Certain times of the year are peak season for football fans. Others rev the engine for basketball junkies or baseball enthusiasts. This week in Memphis, Tennessee, it’s a special week for all three types. If you dress yourself in homage to your favorite local team — Grizzlies? Redbirds? Tigers? — open your closet wide. It’s gonna be a fun week.
• The Redbirds open the home portion of their 20th season Tuesday night at AutoZone Park. This year’s club features a trio of prospects the 2016 team couldn’t claim. Catcher Carson Kelly (the Cardinals’ 4th-ranked prospect, according to Baseball America) and centerfielder Harrison Bader (7th) will be in the lineup every day. Pitcher Luke Weaver (2nd) will lead the Memphis rotation once he returns from the disabled list (back tightness).
Better yet, franchise icon Stubby Clapp is back in the Redbirds’ dugout, now conducting things as manager. “We’ll play good Cardinal baseball,” said Clapp before his team’s exhibition game with the St. Louis Cardinals on March 30th. “Run the bases hard, good solid defense, fundamentals, pitch to contact, and challenge the other team. Those are the principles. Now it’s a matter of us executing.”

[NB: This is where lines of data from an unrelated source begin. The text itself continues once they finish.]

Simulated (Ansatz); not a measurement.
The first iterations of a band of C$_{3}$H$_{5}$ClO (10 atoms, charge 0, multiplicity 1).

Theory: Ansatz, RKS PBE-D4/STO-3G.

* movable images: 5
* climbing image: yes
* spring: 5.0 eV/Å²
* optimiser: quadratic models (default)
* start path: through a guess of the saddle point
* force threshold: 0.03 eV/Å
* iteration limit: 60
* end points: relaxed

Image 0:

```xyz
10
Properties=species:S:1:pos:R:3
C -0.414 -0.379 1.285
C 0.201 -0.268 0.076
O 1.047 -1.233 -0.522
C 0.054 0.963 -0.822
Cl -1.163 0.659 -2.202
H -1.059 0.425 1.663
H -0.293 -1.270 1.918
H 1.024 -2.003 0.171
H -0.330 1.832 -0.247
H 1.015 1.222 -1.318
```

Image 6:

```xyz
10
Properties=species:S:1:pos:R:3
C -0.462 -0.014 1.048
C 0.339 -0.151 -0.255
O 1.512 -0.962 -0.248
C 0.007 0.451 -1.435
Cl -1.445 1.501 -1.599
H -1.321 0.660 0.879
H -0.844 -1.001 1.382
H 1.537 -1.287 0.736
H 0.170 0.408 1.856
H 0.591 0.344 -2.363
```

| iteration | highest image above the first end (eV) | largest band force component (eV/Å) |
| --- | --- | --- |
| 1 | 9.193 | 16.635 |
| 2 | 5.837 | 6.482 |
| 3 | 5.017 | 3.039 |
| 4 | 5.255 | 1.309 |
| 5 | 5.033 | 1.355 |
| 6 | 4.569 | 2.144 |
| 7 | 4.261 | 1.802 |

As far as returning to the franchise where he played four years — where he got his call to the big leagues in 2001 — Clapp doesn’t hold back. “There are a lof of overwhelming feelings,” he says. “Sitting at Chief’s desk. I can’t even refer to it as mine; that’s Chief’s desk. [Clapp’s manager in Memphis, Gaylen Pitts, was affectionately called Chief.] In the end, though, it’s not about me coming home. It’s about getting these guys ready for the big leagues.”
The Redbirds will enter play Tuesday with a winning record, have taken three of their first four games at New Orleans. (They play Monday night in NOLA.)
• The day after the Redbirds open their home schedule, the Memphis Grizzlies will close their 16th regular season at FedExForum with a game against the Dallas Mavericks. And for the seventh year in row, the regular-season finale will serve as mere prelude to a Griz playoff run. Only two other NBA franchises can claim such a current streak. One is the team Memphis will face in the first round, the San Antonio Spurs. (The NBA would not conduct playoffs without the Spurs.) The other is the Atlanta Hawks. Wednesday’s game may be meaningless in the standings, but what an opportunity to salute, in particular, Mike Conley, Marc Gasol, Tony Allen, and Zach Randolph. You can’t win an NBA title without making the playoffs. Somehow, the Grizzlies’ “core four” have made the postseason feel routine in these parts.
• Then the Memphis Tiger football team plays its annual spring game — Friday Night Stripes — to end the workweek. This year’s event should bring a healthy dose of optimism, the Tigers coming off a third consecutive bowl season. (Tiger football would seem to occupy the other end of the community-mood spectrum from Tiger basketball these days.) Not since quarterback Danny Wimprine and tailback DeAngelo Williams returned for the 2004 season has a Tiger team welcomed back the kind of tandem star power it has in senior quarterback Riley Ferguson (3,698 passing yards and 32 touchdowns in 2016) and senior wideout Anthony Miller (95 receptions for 1,434 yards and 14 touchdowns). Coach Mike Norvell has a season behind him and knows the community landscape in ways he didn’t a year ago. The U of M is another year closer, astonishingly, to being “a football school.”
Last week was a downer, with the news the Racquet Club of Memphis is losing its annual tournament, a staple on the local sports calendar since 1977. But there’s so much left to cheer in this town. Three events over four nights this week — baseball, basketball, and football — will remind us the games do, in fact matter. Dress up, Memphis. Your teams are here to play.